There is a school of romantics who uphold the view that the Indian electorate is so amazingly canny that it should get honorary membership of the Mensa club for earthly geniuses. Its unceasing ability to either quietly reject existing rulers or boisterously endorse new claimants for governance has won it many admirers.
Democracy, as every member of the political class is only too aware, means never to take the voters for granted.
In the past, the Congress learnt this lesson and on May 13 it was the turn of the BJP to imbibe the cruel knock of unexpected rejection.

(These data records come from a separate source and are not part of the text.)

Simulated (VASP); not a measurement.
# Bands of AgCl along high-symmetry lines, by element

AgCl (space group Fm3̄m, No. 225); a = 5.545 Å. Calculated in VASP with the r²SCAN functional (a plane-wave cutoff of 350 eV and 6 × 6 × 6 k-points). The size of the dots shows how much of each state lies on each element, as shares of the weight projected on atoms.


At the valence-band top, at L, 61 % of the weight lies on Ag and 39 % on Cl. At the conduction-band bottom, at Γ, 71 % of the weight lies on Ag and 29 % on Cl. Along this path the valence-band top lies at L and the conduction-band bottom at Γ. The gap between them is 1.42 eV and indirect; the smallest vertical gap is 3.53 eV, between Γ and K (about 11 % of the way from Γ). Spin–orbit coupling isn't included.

It is a lesson that will no doubt be digested by yesterday's rulers, regardless of whether or not they make a song and dance of the learning process. For the moment that is the least of the nation's concerns.
Far more relevant is the question: did the voters choose wisely?
The 14th general election has resulted in a categorical rejection of the NDA and, by implication, its entire leadership. It is a rejection of the NDA mascot Atal Bihari Vajpayee as much as it is a rejection of L K Advani, the most lucid advocate of India Shining.
I have little doubt that it is also a repudiation of the type of campaign the BJP mounted. There is no point pretending it was a half-way rejection or to point an accusing finger at individuals like Narendra Modi or Jayalalithaa who were not central to the battle.
The NDA may have given India six years of good governance whose worth will be recognised by history. For the moment, however, it has been designated second-best by the voters.
The problem is there has been no unequivocal endorsement of an alternative. The Congress and the DMK-led alliance may have together won 216 seats, which is 29 seats more than the NDA. That is still well short of the majority. Add the 61 seats won by the Left and the 36 won by the Samajwadi Party and the Congress can easily command a majority. But that still does not answer the fundamental question that the people will be asking in the coming days: what is the nature of the mandate?
The facile answer is that it is a secular mandate. In reality this means absolutely nothing. Except for V P Singh who addressed some press conferences during the campaign, the secular-communal was an invisible feature of this campaign. Even in Gujarat, neither the BJP nor the Congress raised it. However, in the final stages of the campaign, the Left did use Gujarat to successfully scare minorities away from the NDA in West Bengal.
Likewise, the suggestion that the verdict constitutes a categorical rejection of economic reforms and an endorsement of socialism is preposterous. The three Gandhis, by their own admission, didn't believe there was anything to feel good about. Yet, the Congress campaign -- if the party's advertisements are anything to go by-merely questioned the BJP's right to appropriate all the credit for India's achievements. We were there before, claimed the Congress, maybe legitimately, although P V Narasimha Rao was conveniently dubbed a non-person.
I raise these issues because since May 13, the vocal apparatchiks of the two Communist parties have been, in effect, demanding that the new government should be pursuing the regressive and antediluvian policies of the Left. The foreign policy of the NDA has been dubbed 'pro-imperialist' and its economic policies described as 'pro-rich and anti-poor,' whatever that means. The Left has demanded an end to divestment in the public sector and the CPI's A B Bardhan has even raised the question of control over education.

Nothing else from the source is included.